SECURITIES AND EXCHANGE COMMISSION

Washington, D.C. 20549

 

 

Schedule TO

Tender Offer Statement under Section 14(d)(1) or 13(e)(1)

Of the Securities Exchange Act of 1934

 

 

Actua Corporation

(Name of Subject Company (Issuer) and Filing Person (Offeror))

 

 

Common Stock, par value $0.001 per share

(Title of Class of Securities)

005094107

(CUSIP Number of Class of Securities)

Suzanne L. Niemeyer, Esq.

Managing Director, General Counsel and Secretary

555 E. Lancaster Avenue, Suite 640

Radnor, Pennsylvania 19087

(610) 727-6900

(Name, Address and Telephone Number of Person Authorized to Receive Notices and

Communications on Behalf of the Filing Persons)

 

 

With a copy to:

Henry N. Nassau, Esq.

Stephen M. Leitzell, Esq.

Dechert LLP

2929 Arch Street

Philadelphia, Pennsylvania 19104

(215) 994-4000

 

 

CALCULATION OF FILING FEE

 

Transaction Valuation   Amount of Filing Fee*
Not applicable   Not applicable
 
* Pursuant to General Instruction D to Schedule TO, a filing fee is not required in connection with this filing as it relates solely to preliminary communications made before the commencement of a tender offer.

 

☐  Check the box if any part of the fee is offset as provided by Rule 0-11(a)(2) and identify the filing with which the offsetting fee was previously paid. Identify the previous filing by registration statement number, or the Form or Schedule and the date of its filing.

 

Amount Previously Paid: Not Applicable

     Filing Party: Not Applicable

Form or Registration No.: Not Applicable

     Date Filed: Not Applicable

 

☒  Check the box if the filing relates solely to preliminary communications made before the commencement of a tender offer.
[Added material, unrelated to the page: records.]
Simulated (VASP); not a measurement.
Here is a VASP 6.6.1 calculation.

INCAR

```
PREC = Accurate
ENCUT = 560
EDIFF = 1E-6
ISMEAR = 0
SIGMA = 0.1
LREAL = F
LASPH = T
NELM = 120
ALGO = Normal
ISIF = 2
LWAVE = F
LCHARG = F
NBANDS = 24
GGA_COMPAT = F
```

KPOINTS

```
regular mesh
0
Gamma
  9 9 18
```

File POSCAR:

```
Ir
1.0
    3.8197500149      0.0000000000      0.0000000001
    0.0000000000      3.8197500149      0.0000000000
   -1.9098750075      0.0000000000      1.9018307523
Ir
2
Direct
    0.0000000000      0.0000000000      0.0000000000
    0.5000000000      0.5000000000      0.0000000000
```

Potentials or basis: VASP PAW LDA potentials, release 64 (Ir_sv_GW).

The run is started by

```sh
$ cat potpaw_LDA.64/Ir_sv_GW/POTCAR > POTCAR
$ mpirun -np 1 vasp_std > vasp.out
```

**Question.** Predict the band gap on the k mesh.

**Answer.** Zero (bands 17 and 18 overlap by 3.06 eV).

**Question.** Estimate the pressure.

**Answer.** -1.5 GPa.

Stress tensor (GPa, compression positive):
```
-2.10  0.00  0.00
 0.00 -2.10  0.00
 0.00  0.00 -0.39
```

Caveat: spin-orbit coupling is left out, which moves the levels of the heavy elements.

Check the appropriate boxes below to designate any transactions to which the statement relates:

 

  ☐  third-party tender offer subject to Rule 14d-1.
  ☒  issuer tender offer subject to Rule 13e-4.
  ☐  going-private transaction subject to Rule 13e-3.
  ☐  amendment to Schedule 13D under Rule 13d-2.

Check the following box if the filing is a final amendment reporting the results of the tender offer: ☐

 

 

 


Important Additional Information will be Filed with the U.S. Securities and Exchange Commission (“SEC”)

This filing relates solely to preliminary communications made before the commencement of a planned tender offer by Actua Corporation (“Actua”) to purchase for cash shares of its common stock, par value $0.001 per share, having an aggregate purchase price of up to $80,000,000, at a purchase price not less than $12.00 per share nor greater than $14.00 per share, net to the seller in cash, less any applicable withholding taxes and without interest (such offer, the “Tender Offer”).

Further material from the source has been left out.